Despite being ranked No. 8 in the USA TODAY Sports/MMAjunkie MMA bantamweight rankings, Jorgensen knew his road to a title shot would be a long one since his recent losses have come to the division’s elite. So for Saturday’s UFC on FOX 9 event, he’s dropping to flyweight and hoping to revive his championship hopes.

Up first for Jorgensen (14-7 MMA, 3-3 UFC), a WEC vet, is former Bellator MMA champion Zach Makovsky (16-4 MMA, 0-0 UFC), who recently replaced injured John Dodson (15-6 MMA, 4-1 UFC). They meet on the FOX Sports 1-televised preliminary card of the event, which airs from Sleep Train Arena in Sacramento, Calif.

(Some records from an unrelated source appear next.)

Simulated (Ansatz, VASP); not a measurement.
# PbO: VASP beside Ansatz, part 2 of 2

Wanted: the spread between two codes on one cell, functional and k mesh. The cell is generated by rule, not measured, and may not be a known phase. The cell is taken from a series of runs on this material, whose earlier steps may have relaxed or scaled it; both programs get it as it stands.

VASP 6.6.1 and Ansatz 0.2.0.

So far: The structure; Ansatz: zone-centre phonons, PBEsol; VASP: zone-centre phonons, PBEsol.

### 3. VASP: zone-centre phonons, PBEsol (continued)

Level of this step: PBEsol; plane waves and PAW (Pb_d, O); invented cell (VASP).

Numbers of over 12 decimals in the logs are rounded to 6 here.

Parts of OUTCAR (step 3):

While weight cuts and division drops can be menacing for even savvy vets, Jorgensen said it’s been a solution to not only his title-shot problem, but also his overall health.

“I’m great,” he today told MMAjunkie. “I feel as great as I’ve ever felt. I’m healthier now than I was at 135, and I’ve done it the right way. It’s why I haven’t fought in so long.

“I woke up today at 132. I’m still eating, still drinking, still feed good. I’ll make this weight real easy.”

He said one reason he’s healthier and feeling better is that the bantamweight division gave him a little too much of a leash to resort to bad habits, namely his diet.

“It’s a long story, but the short of it? Fighting at 135, I was eating whatever I wanted whenever,” said Jorgensen, who suffered a submission loss to Urijah Faber in his final bantamweight bout earlier this year. “Even in camp, I could sneak a cheeseburger in there, eat whatever I wanted, even pizza. Now I hired Phase IV Sports Physiology.

“I never ran before. … I trained hard just to get in shape, and I was always in better shape than anyone I’ve ever fought. But this time, we hired these sports physiologists, and they put me on a running regiment, my diet was built around my wrestling metabolism rate and how I actually burn calories just resting, and throughout the whole duration of this, I never dipped below what I was burning. I was never in a deficit, calorie-wise.”

He saw the results quickly, and for the first time, he’s now going to wake up on weigh-in day with little to worry about.

“Just by doing that, the first eight weeks I lost 10 pounds,” he said. “I went from walking around at 148 – and still eating and drinking and being normal – down to 137, 138.

“And now that we’re getting ready for the cut, we’re doing it the smart way. I used to cut eight pounds of water the morning of because I could. Now it’s easy. I love it.”